Intermolecular forces are forces between molecules. In contrast, intramolecular forces are forces within a molecule.

Intramolecular forces vs intermolecular forces

Let’s look at the bonding in carbon and oxygen. Carbon is a giant covalent structure. This means it contains a large number of atoms held together in a repeating lattice structure by many covalent bonds. Covalent bonds are a type of intramolecular force. In contrast, oxygen is a simple covalent molecule. Two oxygen atoms bond using one covalent bond, but there are no covalent bonds between molecules. Instead there are just weak intermolecular forces. To melt diamond, we need to break these strong covalent bonds, but to melt oxygen we simply need to overcome the intermolecular forces. As you’re about to find out, breaking intermolecular forces is much easier than breaking intramolecular forces. Let’s explore intramolecular and intermolecular forces now.

Intramolecular forces

As we defined above, intramolecular forces are forces within a molecule. They include ionic, metallic, and covalent bonds. You should be familiar with them. (If not, check out Covalent and Dative Bonding, Ionic Bonding, and Metallic Bonding.) These bonds are extremely strong and breaking them requires a lot of energy.

Intermolecular forces

An interaction is an action between two or more people. Something that is international occurs between multiple nations. Likewise, intermolecular forces are forces between molecules. These are weaker than intramolecular forces, and don’t require as much energy to break. They include van der Waals forces (also known as induced dipole forces, London forces or dispersion forces), permanent dipole-dipole forces, and hydrogen bonding. We’ll explore them in just a second, but first we need to revisit bond polarity.

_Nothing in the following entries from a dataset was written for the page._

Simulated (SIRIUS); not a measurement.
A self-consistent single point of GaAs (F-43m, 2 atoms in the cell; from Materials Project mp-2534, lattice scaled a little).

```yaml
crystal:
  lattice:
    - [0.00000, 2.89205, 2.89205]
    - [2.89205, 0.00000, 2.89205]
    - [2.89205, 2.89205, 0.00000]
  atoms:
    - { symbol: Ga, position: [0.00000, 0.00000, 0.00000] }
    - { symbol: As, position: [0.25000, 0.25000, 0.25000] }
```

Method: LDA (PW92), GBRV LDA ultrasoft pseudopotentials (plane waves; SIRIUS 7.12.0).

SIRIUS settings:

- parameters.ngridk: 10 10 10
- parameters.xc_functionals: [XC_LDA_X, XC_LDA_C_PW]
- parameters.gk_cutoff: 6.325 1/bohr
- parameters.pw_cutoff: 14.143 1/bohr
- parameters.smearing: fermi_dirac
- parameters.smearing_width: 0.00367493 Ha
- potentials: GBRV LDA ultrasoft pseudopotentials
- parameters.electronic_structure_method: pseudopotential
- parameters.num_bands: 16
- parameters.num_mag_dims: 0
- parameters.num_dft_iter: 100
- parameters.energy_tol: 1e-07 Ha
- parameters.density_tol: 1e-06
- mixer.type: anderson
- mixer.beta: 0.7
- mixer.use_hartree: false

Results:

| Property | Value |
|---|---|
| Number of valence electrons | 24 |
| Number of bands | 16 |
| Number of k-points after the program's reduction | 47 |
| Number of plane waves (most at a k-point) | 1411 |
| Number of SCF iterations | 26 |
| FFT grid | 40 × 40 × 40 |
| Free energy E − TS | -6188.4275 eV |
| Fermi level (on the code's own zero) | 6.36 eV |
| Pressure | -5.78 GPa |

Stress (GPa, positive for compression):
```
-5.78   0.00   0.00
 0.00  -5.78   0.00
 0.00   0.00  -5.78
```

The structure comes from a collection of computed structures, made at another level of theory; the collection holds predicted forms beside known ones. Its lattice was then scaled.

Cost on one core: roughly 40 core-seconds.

Fig. 1 - A diagram showing the relative strengths of intramolecular and intermolecular forces

Bond polarity

As we mentioned above, there are three main types of intermolecular forces:

  • Van der Waals forces.
  • Permanent dipole-dipole forces.
  • Hydrogen bonding.

How do we know which one a molecule will experience? It all depends on bond polarity. The bonding pair of electrons is not always spaced equally between two atoms joined with a covalent bond (remember Polarity?). Instead, one atom could attract the pair more strongly than the other. This is due to differences in electronegativities.

A more electronegative atom will pull the pair of electrons in the bond towards itself, becoming partially negatively-charged, leaving the second atom partially positively-charged. We say that this has formed a polar bond and the molecule contains a dipole moment.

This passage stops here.